Keeping It Simple
When considering a working definition of a meat and three restaurant, or just a plain ole “meat and three”, as most folks say, one could keep it pretty simple and be done with it. In its most basic form, a “meat and three” is a dining establishment offering an option on their menu that includes one meat and three vegetables, or one meat and three “sides.”
You could pretty much leave it at that, and many people would be quite satisfied … especially frequent visitors to the “pure” version of the genre, like the one that is closest to where I live, Cal’s Country Kitchen in Madison, TN, a suburb of Nashville.
Cal’s is only open for lunch and there is nothing else on the menu except dessert. They are run by a small staff, located in an old house sort of behind Kroger and next to the Madison Lodge. The decorations aren’t fancy or expansive, but friend, your trip to Cal’s should be focused on the food, and probably the family or friend(s) you eat with.
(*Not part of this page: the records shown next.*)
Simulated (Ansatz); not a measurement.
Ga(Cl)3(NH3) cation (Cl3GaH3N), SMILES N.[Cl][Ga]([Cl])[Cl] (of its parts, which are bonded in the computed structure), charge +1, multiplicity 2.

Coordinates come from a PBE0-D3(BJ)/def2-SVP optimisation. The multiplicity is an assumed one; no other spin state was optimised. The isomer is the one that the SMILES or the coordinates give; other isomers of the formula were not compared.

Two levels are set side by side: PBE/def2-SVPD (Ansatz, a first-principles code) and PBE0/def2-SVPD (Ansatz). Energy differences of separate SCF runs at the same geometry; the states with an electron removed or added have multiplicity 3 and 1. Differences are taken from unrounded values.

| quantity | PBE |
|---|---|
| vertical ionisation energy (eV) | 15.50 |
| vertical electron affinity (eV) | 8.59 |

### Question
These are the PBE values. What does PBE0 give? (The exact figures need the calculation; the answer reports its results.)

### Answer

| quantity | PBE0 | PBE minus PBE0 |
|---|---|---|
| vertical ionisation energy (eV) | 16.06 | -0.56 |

Cal’s is a solid “meat and three” and could be described by several terms: home cooking, country cooking, soul food, southern style, grandmaw’s cooking, etc. They are the quintessential version of what I would term a traditional meat-and-three restaurant. Cal’s is a model for the working definition mentioned above.
When talking about meat-and-threes, the terms “blue plate” or “lunch plate” are used as well as “steam table” and “cafeteria style”, and some folks like to include the buffets in this genre (although I don’t include buffets on this site). Additionally, one can’t forget the typical cornbread (or roll or biscuit) and sweet tea that are almost universally included in meat-and-threes, especially across the South.
Not So Simple
Like most things in our modern society, however, the “meat and three” is not always simple when taken “in toto”, as one of my accounting professors used to say. But that’s not necessarily a bad thing. As times have changed, new owners/cooks/chefs have taken the concept to new and different places. Palates have “evolved”, as well, and there are varied opinions about food, in general, which has led to many more options than the “traditional” version of the meat-and-three that I grew up with.
In future posts, we’ll take a look at a variety of options in our new meat-and-three world, and I think you’ll enjoy the journey. Maybe you will venture out into the great unknown (USA page) and find some cool, new places in which to enjoy a great meal with friends, family, business associates, or maybe even a date. But, it’s my hope that we will also keep the doors wide open to the more traditional meat-and-three restaurants that, some have tried for years to say, are dead on the vine … but that we know are very much alive and thriving in many spots across the country.